The situation is all too familiar for many pension scheme trustees and employers:
- a funding deficit which continues to grow;
- an employer which is becoming increasingly less able to support the scheme; and
- disagreements between the trustees and employer over the level of deficit repair contributions (DRCs) which are affordable.
On 2 June 2017 the Pensions Regulator (TPR) issued its report on the way in which these problems have been resolved for the Hoover (1987) Pension Scheme.
The scheme had been struggling for some time with the trustees and employer unable to reach agreement on the scheme’s March 2013 actuarial valuation. In particular, the parties could not agree on the level of DRCs which the employer could afford.
Clean up attempt no. 1
The employer approached the Regulator in 2015 to propose a regulated apportionment arrangement (RAA). An RAA enables an employer to stop participating in a defined benefit scheme and for the debt that would then otherwise be due from it to be apportioned to another company, provided that certain conditions are met. Hoover’s RAA proposal was rejected on the basis that the necessary statutory conditions for an RAA were not met; in particular, it was not felt that the employer’s insolvency was inevitable within one year.

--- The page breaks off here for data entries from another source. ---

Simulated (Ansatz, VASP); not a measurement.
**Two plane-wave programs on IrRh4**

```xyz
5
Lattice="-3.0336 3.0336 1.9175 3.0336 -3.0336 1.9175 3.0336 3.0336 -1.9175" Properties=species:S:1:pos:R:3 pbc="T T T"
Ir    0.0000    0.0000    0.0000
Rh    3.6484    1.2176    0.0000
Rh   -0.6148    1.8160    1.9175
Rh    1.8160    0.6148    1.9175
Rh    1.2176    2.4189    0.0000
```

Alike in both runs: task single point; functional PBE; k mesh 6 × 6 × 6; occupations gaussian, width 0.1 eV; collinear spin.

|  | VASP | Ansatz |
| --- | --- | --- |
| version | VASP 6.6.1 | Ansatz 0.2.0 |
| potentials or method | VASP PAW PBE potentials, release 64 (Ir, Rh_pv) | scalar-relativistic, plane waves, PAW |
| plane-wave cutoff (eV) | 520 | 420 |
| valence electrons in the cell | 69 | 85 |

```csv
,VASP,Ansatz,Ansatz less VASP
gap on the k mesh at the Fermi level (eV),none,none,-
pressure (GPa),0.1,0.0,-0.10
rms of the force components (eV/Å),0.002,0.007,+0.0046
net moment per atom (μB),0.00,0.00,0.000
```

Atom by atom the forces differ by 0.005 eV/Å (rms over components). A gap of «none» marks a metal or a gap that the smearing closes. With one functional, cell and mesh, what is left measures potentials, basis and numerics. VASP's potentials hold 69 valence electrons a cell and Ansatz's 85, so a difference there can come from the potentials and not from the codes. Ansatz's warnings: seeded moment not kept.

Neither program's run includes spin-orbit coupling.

The parties continued to explore ways of restructuring the employer’s business and its liability to the scheme but were still unable to reach agreement.
The Regulator intervenes
At this point (almost two years after the valuation should have been completed) the Regulator decided to intervene by exercising a power which it has held since April 2005 but has never previously used.
Section 71 of the Pensions Act 2004 enables the Regulator to direct an appropriately skilled person to produce a report on any matter which is relevant to the Regulator when exercising its functions.
In this case the Regulator instructed an expert to review the employer’s financial position and report on the level of DRCs which were affordable. The report concluded that the employer’s position had weakened and that there were no adequate DRCs which were affordable without parent company support. The parent company was under no legal obligation to provide this support and duly refused to do so.
Clean up attempt no. 2
Hoover’s business continued to decline to the point where insolvency was becoming inevitable. A second RAA was proposed in early 2017 and, after considering all the relevant factors, the Regulator concluded that an RAA was “an appropriate and reasonable course of action” which would lead to “a better outcome for the scheme than would otherwise have resulted from an uncontrolled insolvency.”
What does this tell us?
The Regulator states that RAAs remain extremely uncommon and will only be approved if all the necessary tests are satisfied and it is reasonable in the circumstances. However, what we do learn from the Hoover case is that the Regulator may be willing to intervene to force trustees and employers to consider the issues in a way that it has not previously done.
Once the dust has settled on Hoover, it will be interesting to see whether the Regulator’s experience of exercising this power will lead to a more pro-active approach when it is faced with trustee/employer deadlock in other situations in the future.